This change does the following:
- Strengthens the labeled-response guarantee to require labeling in the absence of "exceptional conditions". This should rule out the possibility of compliant implementations that routinely fail to label their responses. The objective here is to give client developers (in a greenfield setting where the server is guaranteed to implement labeled-response) the confidence to remove fallback routing of unlabeled responses.
- Describes explicitly (in a non-normative section) the possibility of such a client discarding/ignoring unlabeled responses.
From discussion, this would be considered an erratum and it would be necessary to confirm that existing server implementations comply with the strengthened guarantee.
As a client dev, "exceptional" sounds a lot more reliable than "when feasible". "exceptional" makes it clear that a hard timeout for the pathological cases is enough.

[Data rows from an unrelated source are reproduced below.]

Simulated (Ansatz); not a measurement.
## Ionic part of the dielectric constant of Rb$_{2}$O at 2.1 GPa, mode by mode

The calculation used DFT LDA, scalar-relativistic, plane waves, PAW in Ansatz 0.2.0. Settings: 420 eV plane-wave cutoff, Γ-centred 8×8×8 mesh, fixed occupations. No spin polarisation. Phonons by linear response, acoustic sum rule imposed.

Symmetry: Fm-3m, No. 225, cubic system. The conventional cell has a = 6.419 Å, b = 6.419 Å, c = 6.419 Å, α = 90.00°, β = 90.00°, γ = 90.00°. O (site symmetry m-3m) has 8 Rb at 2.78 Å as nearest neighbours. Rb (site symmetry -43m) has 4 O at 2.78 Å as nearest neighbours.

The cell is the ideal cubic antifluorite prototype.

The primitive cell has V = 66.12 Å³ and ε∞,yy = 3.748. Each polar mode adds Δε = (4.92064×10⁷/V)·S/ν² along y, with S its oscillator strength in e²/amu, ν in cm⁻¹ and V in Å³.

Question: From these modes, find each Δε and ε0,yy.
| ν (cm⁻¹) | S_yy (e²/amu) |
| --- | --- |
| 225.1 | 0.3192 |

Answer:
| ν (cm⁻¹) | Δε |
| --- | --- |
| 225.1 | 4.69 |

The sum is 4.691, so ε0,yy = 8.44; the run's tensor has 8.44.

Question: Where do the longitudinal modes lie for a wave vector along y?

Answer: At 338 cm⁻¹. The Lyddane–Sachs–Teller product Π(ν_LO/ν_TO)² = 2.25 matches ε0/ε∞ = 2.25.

Additionally, without this patch it is tempting to add labeled-response support to a bouncer even if the upstream server doesn't support it. The bouncer could have the hardcoded "if I sent a JOIN, the response will be JOIN or ERR_NOSUCHCHANNEL or…" logic and manually insert labels on replies. This doesn't work for echo-message though, and this new wording makes it clear it's a bad idea.
tl;dr +1 from me!
To clarify what's at stake here, we'd want to go through the current support table, which lists (for servers):
- [x] Ergo
- [x] IRCCloud Teams
- [ ] InspIRCd
- [ ] UnrealIRCd
and verify that there is no routine circumstance under which they do not label a response. For example, it would be a problem if remote WHOIS is never labeled.
From discussion with InspIRCd, the stronger version of the guarantee is not supported there, and cannot be for architectural reasons. So this goes back to an approach similar to #422 (adding a new flag for advertising the stricter behavior). However, the guarantee here is weaker than it was on #422; there it was an unconditional MUST, here's it's a MUST modulo "exceptional runtime conditions".
This feels like a solution in search of a problem. Have any existing client implementations actually asked for this?
This feels like a solution in search of a problem. Have any existing client implementations actually asked for this?
I think this reverses the order of things. Existing client implementations don't need this --- they've already built routing logic for numerics that works around the lack of labeled-response. The objective here is to make possible a greenfield IRCv3 client that relies on labeled-response because it doesn't have those workarounds.
Those implementations will still have to deal with the reality that:
- Legacy servers not supporting labelled responses exist and will always exist.
- All but a few niche single-node implementations like Ergo can not make this strictness guarantee.
I wonder if an alternative might suffice, where we have an explicit labeled response messages which indicates labeled replies are unsupported for this request. Instead of indicating the implementation is strict, we instead indicate when a message won't get a labeled response clearly and consistently for clients.
C: @label=a WHOIS doe
S: @label=a FAIL ... :Labeled response for this request is not supported.
S: .. an unlabeled WHOIS response ..
Potentially, there could be room for another failure case where we started sending the labeled response but then an error condition occured such as a netsplit
C: @label=a WHOIS doe
S: @label=a ... some whois numerics (not RPL END)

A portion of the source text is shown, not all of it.